The negligence relied on is that defendant had not taken reasonable care to inspect this iron box and to ascertain that the charred condition of these clamps was such that the weight of the whole apparatus was not securely sustained.

It was shown that the iron box had been lifted out of the shaft, and was up where an inspection could have been made for a reasonable length of time before the injury occurred.

The plaintiff's testimony also shows that he was inexperienced in electrical equipment such as this, and that he had never looked in the iron box, and did not know that the clamps holding the cable had become charred.

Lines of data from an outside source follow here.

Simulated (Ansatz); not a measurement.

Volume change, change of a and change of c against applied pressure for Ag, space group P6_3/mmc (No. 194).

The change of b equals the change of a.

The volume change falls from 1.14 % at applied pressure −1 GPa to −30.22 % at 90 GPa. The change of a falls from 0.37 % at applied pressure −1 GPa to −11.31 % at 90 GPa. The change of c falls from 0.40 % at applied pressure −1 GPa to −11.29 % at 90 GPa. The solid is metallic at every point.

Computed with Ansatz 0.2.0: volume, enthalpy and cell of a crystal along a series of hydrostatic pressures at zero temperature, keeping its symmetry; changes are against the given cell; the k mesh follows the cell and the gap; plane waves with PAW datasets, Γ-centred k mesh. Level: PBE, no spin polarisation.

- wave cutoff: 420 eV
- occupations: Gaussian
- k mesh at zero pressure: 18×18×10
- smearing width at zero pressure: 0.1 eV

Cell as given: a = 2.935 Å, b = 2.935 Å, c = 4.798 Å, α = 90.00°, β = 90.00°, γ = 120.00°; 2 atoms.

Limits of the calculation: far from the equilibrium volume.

Defendant's theory of the case is that the whole weight of these wires which slipped and cut off plaintiff's fingers was sustained by the messenger wire and hook which held it up, and that there was no negligence proven concerning the hook or concerning the slipping or bending of the hook so as to go through the box.

On the other hand, plaintiff's evidence clearly shows that the weight of the lead cable surrounding the copper wires was not only sustained by the messenger wire and hook, but also was kept in place and sustained, at least in part, by the wooden clamps inside the iron box, and plaintiff's theory is that the failure to remedy this charred condition of these clamps was one of the efficient causes of the injury, and we may say without going into detail that plaintiff's evidence does tend to support a finding for him on that theory.

Appellant makes two contentions, that the court erred in giving instruction No. 1 asked by the plaintiff, and in refusing instruction No. 7, asked by it.

Plaintiff's...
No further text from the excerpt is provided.